I asked  a question last week.. but I am not sure I successfully put my idea across(http://www.experts-exchange.com/Microsoft/Development/MS-SQL-Server/SQL-Server-2005/Q_26831283.html)

I would like to re introduce the question, but this time I have added more sources.

Most documentation says to put the clustered index on the Primark Key....

However, after reading SQL Server 2008 Query Performance Tuning Distilled (Apress) page 118 it suggests putting a unique non-clustered index on the Primary Key.

This idea is also mentioned in SQL Server 2005 Performance Tuning (Wrox) page 234 and Inside Microsoft SQL Server 2005 Query Tuning and Optimization (Microsoft) 232.

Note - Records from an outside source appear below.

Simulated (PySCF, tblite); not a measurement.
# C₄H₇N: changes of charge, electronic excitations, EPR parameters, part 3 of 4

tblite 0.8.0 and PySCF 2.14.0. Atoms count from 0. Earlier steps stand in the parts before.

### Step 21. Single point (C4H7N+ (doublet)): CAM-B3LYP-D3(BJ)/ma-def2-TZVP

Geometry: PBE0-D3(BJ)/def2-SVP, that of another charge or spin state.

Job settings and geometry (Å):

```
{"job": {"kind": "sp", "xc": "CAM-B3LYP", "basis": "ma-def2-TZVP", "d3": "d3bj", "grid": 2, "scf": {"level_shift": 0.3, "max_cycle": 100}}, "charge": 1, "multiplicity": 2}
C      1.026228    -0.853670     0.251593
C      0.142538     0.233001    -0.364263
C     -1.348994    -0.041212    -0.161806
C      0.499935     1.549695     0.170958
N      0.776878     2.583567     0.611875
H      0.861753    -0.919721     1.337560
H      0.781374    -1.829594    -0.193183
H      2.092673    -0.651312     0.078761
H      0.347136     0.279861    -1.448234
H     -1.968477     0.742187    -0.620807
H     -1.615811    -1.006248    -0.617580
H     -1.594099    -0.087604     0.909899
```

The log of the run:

Does anybody have any comments on not using the clustered index on an IDENTITY(1,1) INT Primary Key column?

I am using sql 2005/2008..... It would be also interesting if a different approach exists for other datase engines?

Here are a number of links which discuss the idea.
http://www.mssqlcity.com/Tips/tipInd.htm - See section beginning 'Avoid creating a clustered index based on an incrementing key'.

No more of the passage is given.